The Department of Homeland Security is planning to conduct research on end-to-end phone call encryption and considers the current telecommunications network insecure, a research official said.

The research on end-to-end phone call encryption will have an eye on creating a platform for the government to communicate for unclassified and official use calls, Vincent Sritapan, a program manager at the Department of Homeland Security’s Science and Technology Directorate told Fifth Domain.

The comments were made during the Black Hat conference in Las Vegas.

“We know that it is a risk area and we know that it is a a challenge. Whether it is financially feasible to do it, even if the technology exists today and we are all going to agree multilaterally on one system, that is a little hard,” Sritapan said. “There are both policy challenges and financial challenges that are there, but we do understand it its a risk and threat area.”

Popular commercial applications like WhatsApp and Signal have the ability to secure phone calls, but there is no standard system for unclassified communications in the federal government.

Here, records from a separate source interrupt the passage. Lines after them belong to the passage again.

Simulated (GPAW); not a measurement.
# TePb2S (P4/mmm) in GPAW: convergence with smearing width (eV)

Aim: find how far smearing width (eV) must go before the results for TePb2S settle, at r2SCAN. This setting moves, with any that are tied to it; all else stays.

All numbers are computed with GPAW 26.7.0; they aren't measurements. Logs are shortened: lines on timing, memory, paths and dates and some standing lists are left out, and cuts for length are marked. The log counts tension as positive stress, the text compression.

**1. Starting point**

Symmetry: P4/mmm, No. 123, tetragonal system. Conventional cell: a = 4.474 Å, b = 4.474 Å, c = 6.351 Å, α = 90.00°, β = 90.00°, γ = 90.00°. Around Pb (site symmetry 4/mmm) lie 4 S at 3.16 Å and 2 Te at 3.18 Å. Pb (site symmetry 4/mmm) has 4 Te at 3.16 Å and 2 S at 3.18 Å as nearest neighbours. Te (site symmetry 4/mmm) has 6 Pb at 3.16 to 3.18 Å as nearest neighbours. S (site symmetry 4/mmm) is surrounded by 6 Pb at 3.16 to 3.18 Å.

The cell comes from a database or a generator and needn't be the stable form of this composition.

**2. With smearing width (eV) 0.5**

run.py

A 2017 Department of Homeland Security report said that the current SS7 protocol that is used for most of the world’s telecommunications traffic has “significant weaknesses.” Messages can be "altered, injected or deleted.” There are “tens of thousands of entry points worldwide, many of which are controlled by countries or organizations that support terrorism or espionage,” the report said.

The U.S. government already has a standard voice communications system for messages that are secret and above, Sritapan said.